Randi Weingarten at Stonewall Jackson MS

AFT state and national officers chat with students at Stonewall Jackson Middle School in Charleston, W.Va.

Stonewall Jackson Middle School hosted a festive celebration of literacy and learning on Dec. 16 when local, state and national AFT officers toured the Charleston school along with representatives from First Book, a national nonprofit organization that puts reading material in the hands of children in need.

The AFT has partnered with First Book to provide new books to students at Stonewall Jackson and one of its feeder elementary schools, along with school grants to purchase more volumes. Plans are under way to involve the school in an AFT Innovation Fund grant to help revitalize the city’s neighborhoods through “community schools”— buildings that offer a range of health, social and other services to children and their families. Stonewall Jackson also has been designated as a five-year community development school pilot program by the state Legislature.

AFT president Randi Weingarten, AFT-West Virginia president Judy Hale and Jackee Long, president of the West Virginia School Service Personnel Association, joined local school leaders to observe an interactive lesson on world religions in sixth-grade teacher Sonja Davison’s classroom and also sat in on exercises in range, median and mode led by sixth-grade teacher Misti Assaley. The mathematics teacher said she was able to hook some students into the discipline by appealing to their love of sports and the prospect of “someday being a statistician.”

student at Stonewall Jackson MS

Stonewall Middle School students like Dahkari Eubanks received free books during the school visit.

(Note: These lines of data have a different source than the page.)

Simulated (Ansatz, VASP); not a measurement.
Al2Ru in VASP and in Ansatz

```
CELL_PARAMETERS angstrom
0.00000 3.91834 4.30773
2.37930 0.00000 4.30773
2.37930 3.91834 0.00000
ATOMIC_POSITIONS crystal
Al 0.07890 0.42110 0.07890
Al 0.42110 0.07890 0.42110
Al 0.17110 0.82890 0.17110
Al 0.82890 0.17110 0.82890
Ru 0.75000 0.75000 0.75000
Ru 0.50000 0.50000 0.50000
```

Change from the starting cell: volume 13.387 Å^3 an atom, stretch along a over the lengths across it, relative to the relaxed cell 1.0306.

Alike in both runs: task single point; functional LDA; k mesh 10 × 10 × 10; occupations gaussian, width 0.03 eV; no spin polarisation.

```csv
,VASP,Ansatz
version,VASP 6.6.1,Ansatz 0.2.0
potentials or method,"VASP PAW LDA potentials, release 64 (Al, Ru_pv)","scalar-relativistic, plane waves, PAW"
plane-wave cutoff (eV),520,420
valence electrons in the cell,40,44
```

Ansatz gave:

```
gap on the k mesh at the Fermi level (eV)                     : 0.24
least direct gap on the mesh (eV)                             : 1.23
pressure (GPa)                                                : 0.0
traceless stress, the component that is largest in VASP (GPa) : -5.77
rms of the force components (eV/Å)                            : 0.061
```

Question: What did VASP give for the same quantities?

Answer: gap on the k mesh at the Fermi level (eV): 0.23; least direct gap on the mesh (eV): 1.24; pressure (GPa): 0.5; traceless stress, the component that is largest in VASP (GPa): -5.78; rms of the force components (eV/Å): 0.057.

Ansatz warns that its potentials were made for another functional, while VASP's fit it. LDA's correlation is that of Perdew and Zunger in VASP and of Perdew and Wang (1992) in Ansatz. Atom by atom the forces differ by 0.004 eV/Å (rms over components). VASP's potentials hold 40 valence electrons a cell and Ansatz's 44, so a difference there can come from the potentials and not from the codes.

The tour ended in the school media center, where students were assembled to receive free books they had selected days before. Stonewall Jackson school librarian Heather Mottesheard was beaming throughout the event and said the book distribution will help build on a new summer reading initiative that the school rolled out in 2011. “When you give children their own books, something that’s really theirs to keep, it’s just amazing to see how invested they become in a desire to read it.”

“It’s just better reading something you can hold,” noted seventh-grader Maddie Plutro, who said she loves adventure stories and plots “that are going to surprise you.”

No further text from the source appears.